Tag Archives: James 1:22

Listening to Jesus

Today, Feb. 10th 2013, is Transfiguration Sunday, or the Feast of the Transfiguration.pic-transfiguration

It’s a well known story, and all three of the Synoptic Gospels recounts it almost exactly the same. Here’s Mark’s version:

Six days later Jesus took with him Peter, James, and John and led them alone up a high mountain privately. And he was transfigured before them, and his clothes became radiantly white, more so than any launderer in the world could bleach them. Then Elijah appeared before them along with Moses, and they were talking with Jesus. So Peter said to Jesus, “Rabbi, it is good for us to be here. Let us make three shelters—one for you, one for Moses, and one for Elijah.” (For they were afraid, and he did not know what to say.) Then a cloud overshadowed them, and a voice came from the cloud, “This is my one dear Son. Listen to him!”Suddenly when they looked around, they saw no one with them any more except Jesus. (Mark 9:2-8 NET)

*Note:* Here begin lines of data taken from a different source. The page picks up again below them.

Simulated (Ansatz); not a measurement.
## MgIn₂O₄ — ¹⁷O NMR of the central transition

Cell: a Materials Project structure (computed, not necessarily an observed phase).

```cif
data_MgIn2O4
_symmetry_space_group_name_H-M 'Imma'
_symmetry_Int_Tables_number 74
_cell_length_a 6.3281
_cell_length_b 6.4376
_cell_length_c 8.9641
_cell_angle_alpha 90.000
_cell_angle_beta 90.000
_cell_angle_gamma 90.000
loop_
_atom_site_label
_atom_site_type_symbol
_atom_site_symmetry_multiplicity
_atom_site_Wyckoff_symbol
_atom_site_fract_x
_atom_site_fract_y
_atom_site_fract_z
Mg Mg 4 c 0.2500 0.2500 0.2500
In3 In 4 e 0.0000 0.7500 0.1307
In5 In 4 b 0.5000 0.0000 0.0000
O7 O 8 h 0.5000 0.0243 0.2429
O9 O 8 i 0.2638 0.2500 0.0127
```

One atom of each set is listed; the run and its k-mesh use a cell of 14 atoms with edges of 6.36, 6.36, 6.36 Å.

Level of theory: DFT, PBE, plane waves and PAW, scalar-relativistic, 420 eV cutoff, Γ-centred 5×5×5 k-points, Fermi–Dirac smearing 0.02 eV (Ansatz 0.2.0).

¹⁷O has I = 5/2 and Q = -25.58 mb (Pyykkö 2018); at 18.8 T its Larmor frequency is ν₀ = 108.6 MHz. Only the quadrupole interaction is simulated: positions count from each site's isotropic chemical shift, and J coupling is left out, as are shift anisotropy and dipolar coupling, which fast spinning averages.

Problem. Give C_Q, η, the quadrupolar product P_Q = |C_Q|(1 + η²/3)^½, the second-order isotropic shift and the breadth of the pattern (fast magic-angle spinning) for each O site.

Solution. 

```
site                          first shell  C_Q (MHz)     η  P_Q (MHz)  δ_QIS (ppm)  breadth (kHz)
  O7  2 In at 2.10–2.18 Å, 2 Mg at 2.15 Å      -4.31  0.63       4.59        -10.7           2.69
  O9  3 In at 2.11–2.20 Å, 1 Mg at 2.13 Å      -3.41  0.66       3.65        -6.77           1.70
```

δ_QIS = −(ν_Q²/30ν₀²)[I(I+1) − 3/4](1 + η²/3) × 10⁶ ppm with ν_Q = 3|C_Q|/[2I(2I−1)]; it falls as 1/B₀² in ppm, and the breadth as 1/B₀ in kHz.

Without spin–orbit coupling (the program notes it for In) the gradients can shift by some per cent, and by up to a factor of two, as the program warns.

Peter’s first reaction to seeing the glorified Jesus talking with Elijah and Moses was to build three tents for them; places where they could reside. This hearkens back to the tabernacle that the Israelites carried around in the desert with them, and which contained the Ark of the Covenant, and God’s glory. God the Father kaiboshes Peter’s idea, and instead affirms who Jesus is (“My Son,” or “My Chosen One”), and tells the disciples to listen to Him.

Mount Tabor is where historians think the Transfiguration took place, and ironically there are now two large churches on the site, a Catholic one and an Orthodox one right beside it.

Mount Tabor

“Listen to him”

But Peter’s reaction is not unique; I think all of us have a tendency to want to keep God at arms length, and in essence, to contain who He is (‘build a shelter for Him’), putting him in a box. Enshrining Him. This is largely subconscious, I’d wager. But God’s words to the three disciples are equally a commandment for us today – “Listen to him.”

The fact that Jesus doesn’t have any recorded words in this passage suggests to me that God wasn’t referring to any specific thing that Jesus said, but to everything that He said. And ‘listen’ doesn’t just mean ‘hear,’ of course, but to hear and do. Jesus essentially says this in John 14:23 – “If anyone loves me, he will obey my teaching.” And James affirms it – “But be doers of the word, and not hearers only, deceiving yourselves” (James 1:22).

In the church today we have a tendency to focus on studying what the Bible teaches, what Jesus said and did, and what we as Christians are to do. There’s no shortage of new books coming out all the time on how to pray, how to evangelize, how to study the Bible, etc. But we’re woefully bad at actually doing these things. As Francis Chan has said, in the Great Commission we’ve focused on the “teaching the nations everything Jesus said” part, but not the “to obey” part. But it’s easy to hear. It’s difficult and costly to listen. But this is what God the Father, Jesus, and the Holy Spirit (through the biblical writers) all call us to. “For it is not those who hear the law who are righteous in God’s sight, but it is those who obey the law who will be declared righteous” (Rom. 2:13).

So I think the lesson of the Transfiguration, at least for me and at least at this point in my life, is to pause, and prayerfully take stock of where I may have built shrines to Jesus’ commands instead of listening to Him about them. What teachings I honour or think are important, but don’t put into practice, making me a fool.

Today, may you take time to do the same.